NEWS

amatrix 0.1.0

Initial public release.

S4 classes adgeMatrix (dense) and adgCMatrix (sparse) extend the Matrix package with backend-dispatch slots for transparent GPU acceleration.
Five backend targets: CPU (default), MLX (Apple Silicon), OpenCL (CLBlast), Metal (Apple sparse), and ArrayFire (portable GPU).
Three precision modes: "strict" (float64 CPU), "exact" (float64 CPU-pinned), and "fast" (float32-permitted GPU).
Automatic dispatch planning with calibration thresholds, resident memory management, and predictable CPU fallback.

matmul, crossprod, tcrossprod, covariance, dist_matrix — backend-dispatched with GPU-resident fast paths.
chol_factor, lu_factor, svd_factor — factorization caching with solve, project, and reconstruct methods.
eigh, am_svd, rsvd, block_lanczos — eigendecomposition and randomized/iterative spectral methods.
sinkhorn — doubly-stochastic scaling with GPU-resident key-chain loop.
ewise, am_sweep, segment_sum, segment_mean — element-wise and reduction operations.
woodbury_solve, woodbury_logdet — Woodbury matrix identity solvers.

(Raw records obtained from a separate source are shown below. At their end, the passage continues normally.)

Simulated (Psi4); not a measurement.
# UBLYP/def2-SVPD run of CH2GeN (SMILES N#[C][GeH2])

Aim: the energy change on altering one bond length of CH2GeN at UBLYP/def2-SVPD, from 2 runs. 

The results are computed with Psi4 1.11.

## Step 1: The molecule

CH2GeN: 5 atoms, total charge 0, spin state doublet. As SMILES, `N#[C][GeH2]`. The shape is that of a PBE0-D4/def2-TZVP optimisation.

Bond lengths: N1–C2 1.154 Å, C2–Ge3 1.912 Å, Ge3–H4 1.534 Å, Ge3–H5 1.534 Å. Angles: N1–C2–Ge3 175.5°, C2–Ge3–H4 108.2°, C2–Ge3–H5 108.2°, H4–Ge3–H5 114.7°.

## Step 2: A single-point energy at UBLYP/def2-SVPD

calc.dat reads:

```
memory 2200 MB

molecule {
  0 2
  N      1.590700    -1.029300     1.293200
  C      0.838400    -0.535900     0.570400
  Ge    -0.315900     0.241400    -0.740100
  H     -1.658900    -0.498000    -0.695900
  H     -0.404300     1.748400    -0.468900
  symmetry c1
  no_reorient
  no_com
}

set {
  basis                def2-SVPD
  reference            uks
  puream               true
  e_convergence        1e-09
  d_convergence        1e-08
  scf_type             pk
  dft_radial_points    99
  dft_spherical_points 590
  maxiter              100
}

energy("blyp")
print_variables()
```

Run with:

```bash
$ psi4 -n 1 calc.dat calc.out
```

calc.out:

many_lm — fit multiple linear models via GPU-accelerated QR with coefficient caching.
lm_fit, array_lm, wls_fit — single and weighted least squares.
ridge_path, ridge_fit — ridge regression over lambda grids.
lm_loo_cv — leave-one-out cross-validation via QR downdate.
pca_coef — PCA coefficient extraction from cached SVD factors.

adgCMatrix with backend-dispatched SpMV and SpMM via OpenCL, Metal, and MLX resident paths.
block_lanczos and svd_factor subspace iteration on sparse inputs.

amatrix.mlx — Apple MLX backend via mlx-c; full dense + sparse support.
amatrix.opencl — OpenCL + CLBlast backend; dense BLAS, factorizations, and sparse products.
amatrix.metal — Apple Metal backend; sparse-first with MPSGraph kernels.
amatrix.arrayfire — ArrayFire backend; portable GPU with safety gates for Apple Silicon.

tools/benchmark-regression.R — canonical regression harness with per-backend worker isolation, direct-file and source-entry parity, and automatic baseline comparison.

amatrix_backend_health_probe() — run a canary op against a backend and record its health (healthy / unhealthy:<reason>). Every backend is probed on first use; subsequent routing decisions respect the probe.
amatrix_backend_status() now reports per-backend health and health_reason columns alongside capabilities, features, and precision modes.
amatrix_fallback_log() and amatrix_fallback_log_reset() — structured log of every dispatch fall-through from a backend to CPU. A non-empty log after a clean conformance run is a stop-ship condition.
amatrix_benchmark_report() — reads tools/baseline.csv and the cached calibration, returning cold-vs-warm timings, warm/cold ratios, calibrated thresholds, and gpu_wins flags per (op × backend).
Calibration cache is tagged with a sys_hash over OS, machine, platform, and R version. Stale caches from a different machine are rejected automatically instead of producing wrong routing.
Auto-fallback with telemetry: every backend error in amatrix_dispatch_op is re-signaled as a calling-style condition (so withCallingHandlers can observe the original error class) AND emits an amatrix_fallback condition with structured metadata, before routing to CPU.
mode = "balanced" is now deprecated. It was never fully implemented (routed to CPU under the hood) and now maps to "exact" with a one-time-per-session deprecation warning. Use "exact" or "fast".

User-facing errors in wrapper functions now emit classed conditions (amatrix_bad_arg, amatrix_bad_backend, amatrix_backend_exists, amatrix_subspace_error) with call = NULL so messages don't leak internal call stacks. tryCatch(..., amatrix_bad_arg = ...) and expect_error(class = "amatrix_bad_arg") both work.

planning_docs/quality-tracking.md is the authoritative quality doc. It carries the coverage matrix (every exported op × four test types + benchmark row + per-backend tier), the stop-ship rules, and the honest backend tier assessment.
tools/audit-dispatch.R — static AST-based audit that enumerates every required dispatch signature for %*% / crossprod / tcrossprod on mixed plain/amatrix pairs and fails the PR gate if any is missing.
Residency tripwire (options(amatrix.residency.tripwire = TRUE) or AMATRIX_RESIDENCY_TRIPWIRE=1) increments a counter on every real GPU-to-host copy; the conformance suite asserts zero trips after a clean run.
Three-lane CI: PR gate (.github/workflows/R-CMD-check.yaml + fast-gates job), nightly stress (nightly-stress.yaml), release gate (release-gate.yaml with required reviewers environment).